Is Newt Gingrich out of comebacks?

ORLANDO, Fla. — Can Newt Gingrich come back a third time?

If he loses Tuesday in Florida’s primary, Gingrich will spend the next month trying to prove the answer is yes.

“We were dead in June and July . but we came roaring back and we will again,” Gingrich said.

Still, the former House speaker, who has pledged to fight on until the GOP convention this summer, faces a tough road out of Florida. He plunges next into a scattershot series of state contests where he has little organization and must overcome steep odds to win.
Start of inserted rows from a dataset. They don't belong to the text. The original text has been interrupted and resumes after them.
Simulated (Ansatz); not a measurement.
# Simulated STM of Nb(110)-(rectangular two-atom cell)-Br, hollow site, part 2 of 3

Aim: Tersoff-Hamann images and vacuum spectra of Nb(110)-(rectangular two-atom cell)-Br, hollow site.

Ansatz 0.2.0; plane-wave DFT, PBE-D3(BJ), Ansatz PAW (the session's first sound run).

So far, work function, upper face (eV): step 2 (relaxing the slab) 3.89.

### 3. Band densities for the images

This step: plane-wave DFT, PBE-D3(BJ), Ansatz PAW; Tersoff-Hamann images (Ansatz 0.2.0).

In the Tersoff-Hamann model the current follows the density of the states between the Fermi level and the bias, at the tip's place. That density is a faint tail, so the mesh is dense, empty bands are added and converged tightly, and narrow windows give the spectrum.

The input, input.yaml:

Gingrich was hoping to ride a wave of enthusiasm to a win in Florida and beyond, stoked by his decisive victory in South Carolina. But unless he pulls off an upset Tuesday, he will have squandered that momentum heading into states that look favorable for leading rival Mitt Romney.

After being battered by the well-funded Romney political machine, the Gingrich campaign will redouble its efforts to “tell the truth about Romney faster and more efficiently than he can lie about us,” Gingrich spokesman R.C. Hammond said.

The calendar works against Gingrich rebounding anytime soon. After a steady march through four state contests in January, the pace quickens before taking a long breather next month.

There are seven elections in February, which kicks off with Nevada’s caucuses Saturday. That will be followed by contests next week in Colorado, Minnesota and Maine as well as a non-binding primary in Missouri. A 17-day break will be capped by primaries in Arizona and Michigan on Feb. 28.

The schedule benefits a candidate, like Romney, with deep pockets and a sophisticated ground game and able to compete on multiple fronts at once. Gingrich, who failed to even get on the ballot in his home state of Virginia for the March 6 Super Tuesday primary, is playing catch-up.

“We’re behind the eight-ball,” acknowledged George Harris, a Las Vegas restaurant owner who serves as a national finance chair for Gingrich and is helping his efforts in Nevada.

Romney has had staff in the state since June and has already begun running ads there. And he’s a known quantity in the state, having won it when he sought the GOP nomination in 2008.

Gingrich dispatched six staffers to Nevada just days ago and they have rapidly built the operation from the ground up.

Maine is in the former Massachusetts governor’s backyard and, in a show of force, he has 40 state legislators backing him. Another candidate, Ron Paul, also has a strong network of support in the state, a holdover from his 2008 presidential run.

Gingrich aides are aiming to hang on.

“We’re getting a late start here,” said John Grooms, Gingrich’s grassroots director in Maine, who until December was backing Herman Cain. “The goal here is to have a good, respectable showing.”

Romney grew up in Michigan and is still looked at as something of favorite son among Republicans in the state.

Romney claimed both Colorado and Michigan in 2008 and maintains networks in each state.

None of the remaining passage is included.